Emotional intelligence spurs employees’ productivity
Emotional Intelligence (EI) has been recently validated with about 25 major skill areas that can influence your career and create abilities that improve your worth at work. These EI skills are not readily measured on standard intelligence or expertise tests. In fact, EI is quite different from IQ. People with emotional intelligence have tremendous advantages that far outweigh highly intelligent people who may be moody, premadonnas or have temper tantrums.
These “emotional intelligence” skills can count for far more when it comes to being a “star performer” or excelling at just about any job. To be outstanding, these EI skills are nearly everything for reaching success and the top of any career ladder. In the USA Today article, “Working Smart,” author Daniel Goleman stresses that emotional intelligence is not just being “nice” or giving free rein to feelings so that it “all hangs out.” Instead, successful people use their EI to manage feelings both appropriately and effectively so that the common good and goals of the work group can be readily achieved.
Each person has a profile of emotional strong and weak point areas. For example, a generality and on the average statement can be made that women are more aware of their emotions, are empathetic and are adept interpersonally.
On the average, men appear more self-confident, optimistic, adapt easily, and handle stress better. Goleman reports that there are far more similarities than differences between women and men and there are five major categories with five components each that complete the EI profile.
To know your emotional intelligence you need to understand these 25 abilities that matter the most. The five major categories include: Self-Awareness, Self-Regulation, Motivation, Empathy, and Social Skills. There are only about two dozen emotional intelligence skills that affect all aspects of work. Some of them are: accurate self-assessment, self-confidence, self-control, conscientiousness, adaptability, innovation, commitment, initiative, political awareness, optimism, understanding others, conflict management skills, team capabilities, communication, and the ability to initiate or manage change.
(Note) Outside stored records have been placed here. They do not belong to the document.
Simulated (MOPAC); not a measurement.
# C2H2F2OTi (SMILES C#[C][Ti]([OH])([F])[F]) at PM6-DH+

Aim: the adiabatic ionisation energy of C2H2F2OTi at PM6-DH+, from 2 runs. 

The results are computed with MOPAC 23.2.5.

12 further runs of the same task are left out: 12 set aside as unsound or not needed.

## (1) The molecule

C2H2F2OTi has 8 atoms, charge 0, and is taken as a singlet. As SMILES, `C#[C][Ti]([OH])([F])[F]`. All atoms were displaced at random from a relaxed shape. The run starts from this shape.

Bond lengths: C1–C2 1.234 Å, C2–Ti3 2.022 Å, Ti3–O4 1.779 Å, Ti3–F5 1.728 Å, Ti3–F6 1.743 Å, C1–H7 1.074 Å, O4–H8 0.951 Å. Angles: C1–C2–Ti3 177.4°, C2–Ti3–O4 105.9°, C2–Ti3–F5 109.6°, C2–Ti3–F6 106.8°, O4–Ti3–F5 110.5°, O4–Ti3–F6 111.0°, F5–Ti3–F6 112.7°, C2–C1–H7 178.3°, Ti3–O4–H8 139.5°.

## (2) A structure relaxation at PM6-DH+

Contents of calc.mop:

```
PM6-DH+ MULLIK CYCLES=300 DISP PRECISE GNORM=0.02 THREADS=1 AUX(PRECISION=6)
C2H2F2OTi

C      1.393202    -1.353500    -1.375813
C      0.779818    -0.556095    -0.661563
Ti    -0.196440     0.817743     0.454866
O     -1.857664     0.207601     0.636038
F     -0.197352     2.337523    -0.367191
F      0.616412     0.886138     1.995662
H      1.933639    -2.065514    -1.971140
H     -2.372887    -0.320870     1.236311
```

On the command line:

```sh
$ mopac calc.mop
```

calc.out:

The good news for everyone is that unlike IQ which does not change much after our teen years, the level of our emotional intelligence can continue to grow, develop and change as it is largely a learned area of expertise. Goleman calls this growth by its old-fashioned word: “maturity.”
Talking It Over And Thinking It Through!
1. Goleman offers twelve questions to ask yourself to see if you work with emotional intelligence. If you answer “yes” to half or more, (and if other people who know you agree with your self-rating) then you are doing okay with your EI. See where you score on these items taken from his emotional intelligence chart.
Do you – can you – are you: understand both your strengths and weaknesses? be depended on to take care of every detail? Do you hate to let things slide? comfortable with change and open to novel ideas? motivated by the satisfaction of meeting your own standards of excellence? Stay optimistic when things go wrong? see things from another person’s point of view and sense what matters most to that person? Let customers’ needs determine how you serve them? Enjoy helping co-workers develop their skills? Read office politics accurately? Able to find “win-win” solutions in negotiations and conflicts? the kind of person other people want on a team? Do you enjoy collaborating with others? usually persuasive?
Add up the number of questions to which you could answer yes. How did you score? Answering yes to six or more of the EI skill items indicates that you are working well and with maturity in the workplace. Do you have more than five questions to which you answered no? Do people who know you well agree with your high number of negative scores? If so, what can you do to change and improve your emotional score?
2. In businesses and workplaces of every kind, a great deal of time has to be spent in meetings. To be effective and productive, these meetings must be carefully planned, skillfully led, and the emotional intelligence of the participants can affect the outcome. What are some things that you need to do as the moderator of the meeting to get all participants to share information and contribute to good decision-making? Remember that the key can be understanding others, political awareness of the emotional currents and power relationships, leveraging diversity, developing others and bolstering their abilities as suggested by Goleman.
3. Another area in which empathy has a play is being a good listener. If you know your emotional intelligence “quotient” needs improvement in your listening ability and that you need to improve your listening habits, what are some of the things you can do to become a “mature” EI listener? What distinguishes good listeners from the bad ones that you may know or have to deal with each day at work?
Thinking about the future!
In the future, employers are going to require emotional intelligence from their workers, especially as these skills become more critical in a global, diverse workplace. Employees will have to participate in team building and use collaborative, emotional intelligence skills that enhance working on shared goals.
To get you started in a new emotional intelligence direction, the key is to change what may be just a bad habit. There are proven techniques that really work to modify behavior, which ultimately can change the outcome of your future at both work and home.
In “Change Your Bad Habits to Good,” the author studied more than 2000 years of self-change concepts and came up with three especially good methods to successfully effect change. “People who have successfully changed their eating habits or career paths often relied on these methods,” states Dr. Robert Epstein, United States International University at San Diego professor.
Digging deeper!
If you are intrigued by the idea that we can change and enhance our emotional intelligence and increase our capacity for job output, earnings, security, and sales, you might want to read Daniel Goleman’s book entitled, working with Emotional Intelligence. Workplace expertise is more than the ability to technically operate equipment, especially as we move toward a service industry economy.